TestBoundaryText is the raw text that produces TestBoundaryRow when parsed. It's exactly at column ends to test boundary conditions.
var TestCardMovementRow = Row{ RawText: TestCardMovementText, RawOriginalDate: "23 Diciem. 30", RawReceiptNumber: "111111 *", RawDetailWithMaybeInstallments: "AN ESTABLISHMENT A C.07/12", RawAmountARS: "11.111,11", RawAmountUSD: "", }
TestCardMovementRow represents a typical credit card movement row with all fields populated.
var TestCardMovementText = "23 Diciem. 30 111111 * AN ESTABLISHMENT A C.07/12 11.111,11 "
TestCardMovementText is the raw text that produces TestCardMovementRow when parsed.
var TestSaldoAnteriorRow = Row{ RawText: TestSaldoAnteriorText, RawOriginalDate: "", RawReceiptNumber: "", RawDetailWithMaybeInstallments: "SALDO ANTERIOR", RawAmountARS: "222.111,66", RawAmountUSD: "110,00", }
TestSaldoAnteriorRow represents a "SALDO ANTERIOR" row with ARS and USD amounts.
var TestSaldoAnteriorText = " SALDO ANTERIOR 222.111,66 110,00 "
TestSaldoAnteriorText is the raw text that produces TestSaldoAnteriorRow when parsed.
var TestShortText = "short text"
TestShortText is the raw text that produces TestShortTextRow when parsed.
var TestShortTextRow = Row{ RawText: TestShortText, RawOriginalDate: "short text", RawReceiptNumber: "", RawDetailWithMaybeInstallments: "", RawAmountARS: "", RawAmountUSD: "", }
TestShortTextRow represents a row with text too short to contain all fields.
var TestTablePositions = PDFTablePositions{
OriginalDateStart: 0,
OriginalDateEnd: 12,
ReceiptStart: 14,
ReceiptEnd: 22,
DetailStart: 24,
DetailEnd: 74,
ARSAmountStart: 76,
ARSAmountEnd: 91,
USDAmountStart: 93,
USDAmountEnd: 110,
}
TestTablePositions defines the standard table positions used in tests. These positions match the Santander PDF format used in most test cases.
var TestWhitespaceRow = Row{ RawText: TestWhitespaceText, RawOriginalDate: "01 Enero", RawReceiptNumber: "1 123456", RawDetailWithMaybeInstallments: "* Detalle con espacios y\tcaracteres!@# 1.234,5", RawAmountARS: "78,90", RawAmountUSD: "", }
TestWhitespaceRow represents a row with various whitespace and special characters.
var TestWhitespaceText = " 01 Enero 01 123456 * Detalle con espacios y\tcaracteres!@# 1.234,56 78,90 "

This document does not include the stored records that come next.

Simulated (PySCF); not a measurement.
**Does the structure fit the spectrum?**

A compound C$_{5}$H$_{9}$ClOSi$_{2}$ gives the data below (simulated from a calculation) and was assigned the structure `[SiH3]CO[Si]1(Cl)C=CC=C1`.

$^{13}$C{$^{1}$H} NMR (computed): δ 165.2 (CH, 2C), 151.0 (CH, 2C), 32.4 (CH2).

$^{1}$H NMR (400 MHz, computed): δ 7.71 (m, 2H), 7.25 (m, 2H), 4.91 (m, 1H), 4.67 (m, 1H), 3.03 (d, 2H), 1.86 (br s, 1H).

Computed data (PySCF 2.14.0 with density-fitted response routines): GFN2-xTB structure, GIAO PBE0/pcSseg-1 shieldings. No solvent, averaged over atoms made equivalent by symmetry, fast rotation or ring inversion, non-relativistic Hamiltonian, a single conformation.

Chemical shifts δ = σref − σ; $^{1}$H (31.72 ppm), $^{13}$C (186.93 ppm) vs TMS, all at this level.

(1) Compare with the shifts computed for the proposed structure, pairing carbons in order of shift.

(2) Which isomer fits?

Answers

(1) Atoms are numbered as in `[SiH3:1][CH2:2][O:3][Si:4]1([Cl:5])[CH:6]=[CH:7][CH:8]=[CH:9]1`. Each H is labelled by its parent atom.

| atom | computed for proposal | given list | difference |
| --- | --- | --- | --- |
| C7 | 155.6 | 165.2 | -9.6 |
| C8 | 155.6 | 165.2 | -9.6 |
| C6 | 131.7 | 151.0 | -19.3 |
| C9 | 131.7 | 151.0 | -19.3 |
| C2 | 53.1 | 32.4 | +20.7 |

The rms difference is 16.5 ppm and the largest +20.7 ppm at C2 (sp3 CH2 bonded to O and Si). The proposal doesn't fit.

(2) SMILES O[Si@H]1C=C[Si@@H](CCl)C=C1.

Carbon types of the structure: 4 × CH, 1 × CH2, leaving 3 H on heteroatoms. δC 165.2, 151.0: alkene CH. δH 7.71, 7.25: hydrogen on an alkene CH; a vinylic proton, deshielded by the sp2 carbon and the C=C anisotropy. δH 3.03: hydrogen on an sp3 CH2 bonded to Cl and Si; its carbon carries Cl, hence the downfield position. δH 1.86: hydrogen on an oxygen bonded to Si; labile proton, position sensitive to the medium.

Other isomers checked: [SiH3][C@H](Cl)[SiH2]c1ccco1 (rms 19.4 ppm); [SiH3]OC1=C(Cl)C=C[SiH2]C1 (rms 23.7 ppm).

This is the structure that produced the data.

TestWhitespaceText is the raw text that produces TestWhitespaceRow when parsed.
Functions ¶
This section is empty.
Types ¶
type FakeTableIterator ¶
type FakeTableIterator struct {
// contains filtered or unexported fields
}
FakeTableIterator is a test-friendly implementation of a table row iterator that allows preloading with a slice of Rows to be returned in sequence.
func NewFakeTableIterator ¶
func NewFakeTableIterator(rows []Row) *FakeTableIterator
NewFakeTableIterator creates a new FakeTableIterator with the given rows.
func (*FakeTableIterator) Next ¶
func (f *FakeTableIterator) Next() (Row, bool)
Next returns the next Row in the sequence and a boolean indicating if there are more rows to return.
func (*FakeTableIterator) NextUtilRegexIsMatched ¶
func (f *FakeTableIterator) NextUtilRegexIsMatched(regex *regexp.Regexp) (Row, bool)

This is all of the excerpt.